CBS Poll: 24 Percent of Florida Clinton Supporters Would Consider Voting Trump to ‘Shake Up The Political System’

Republican presidential candidate Donald Trump takes to the stage to speak during a campaign rally at the Lakeland Linder Regional Airport on October 12, 2016 in Lakeland, Florida.
Joe Raedle/Getty Images

A CBS News poll surveying Florida voters found that almost a quarter of Hillary Clinton supporters would possibly consider voting for Donald Trump to “shake up the political system.”

Pollsters, who released the results Sunday, asked Clinton supporters who had not already voted: “Even though you aren’t voting for him now, would any of these be reasons to consider voting for Donald Trump?” Of those who said they planned to vote for Clinton, 24 percent said “shaking up” political leadership in Washington, D.C. would be a reason to vote for Trump. 

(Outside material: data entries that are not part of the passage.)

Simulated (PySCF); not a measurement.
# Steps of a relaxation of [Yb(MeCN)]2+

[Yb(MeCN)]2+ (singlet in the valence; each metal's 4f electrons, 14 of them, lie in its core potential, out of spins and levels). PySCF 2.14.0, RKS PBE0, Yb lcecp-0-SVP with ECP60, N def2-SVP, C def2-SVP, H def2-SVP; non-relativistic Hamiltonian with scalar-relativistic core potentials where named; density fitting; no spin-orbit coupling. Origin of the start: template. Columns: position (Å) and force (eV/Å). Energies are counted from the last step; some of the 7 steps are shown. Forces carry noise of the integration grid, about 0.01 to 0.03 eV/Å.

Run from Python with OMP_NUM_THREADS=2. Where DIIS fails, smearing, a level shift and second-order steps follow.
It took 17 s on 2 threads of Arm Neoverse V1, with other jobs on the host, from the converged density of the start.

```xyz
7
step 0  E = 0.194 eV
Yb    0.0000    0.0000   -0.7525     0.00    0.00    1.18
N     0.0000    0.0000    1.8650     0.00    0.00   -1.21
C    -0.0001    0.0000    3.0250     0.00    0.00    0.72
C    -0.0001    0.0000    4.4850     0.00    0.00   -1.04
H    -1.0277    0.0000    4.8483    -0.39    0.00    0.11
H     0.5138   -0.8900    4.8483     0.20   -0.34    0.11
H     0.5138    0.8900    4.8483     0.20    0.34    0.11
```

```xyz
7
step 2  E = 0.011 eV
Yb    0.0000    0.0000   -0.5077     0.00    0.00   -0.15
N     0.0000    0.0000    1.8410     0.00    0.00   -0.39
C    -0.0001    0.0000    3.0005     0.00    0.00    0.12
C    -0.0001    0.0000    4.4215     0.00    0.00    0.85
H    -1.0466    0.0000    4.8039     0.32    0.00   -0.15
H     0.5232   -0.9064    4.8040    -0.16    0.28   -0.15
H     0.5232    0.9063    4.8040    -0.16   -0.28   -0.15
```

Another seven percent said that “ending political correctness” is another reason to vote for Trump.

Yet most voters appear dead-set in their choice for president. Of those who have chosen their candidate, 79 percent said their minds are made up. Fifteen percent said their vote is strong, and they “probably” won’t change their vote. Six percent said they “might” or will “probably” change their vote.

When asked how likely they are to vote, 25 percent said they had already voted early or by mail. Another 73 percent said they will “definitely” vote in the upcoming days. Sixty-five percent they “can’t wait” to vote.

Of those who already voted, 98 percent voted by mail. Republicans hold only a tiny lead over Democrats in mail-in votes so far, according to reports.

“In Florida, Republicans typically outperform Democrats in mail-in votes, but this year Democrats may be narrowing that gap and earlier this week were even ahead in the number of mailed ballots cast by voters registered with their party,” ABC News reports. “Registered Republicans had by Friday taken the lead on mail-in votes in Florida but only by about 5,800 votes, a number that pleases the state’s Democratic Party.”

Florida is a critical swing state with 29 electoral votes. Polls show a toss-up between Clinton and Trump, with the CBS poll finding the two were locked in a statistical tie.

CBS questioned 1,042 likely Florida voters from Oct. 20 to Oct. 21.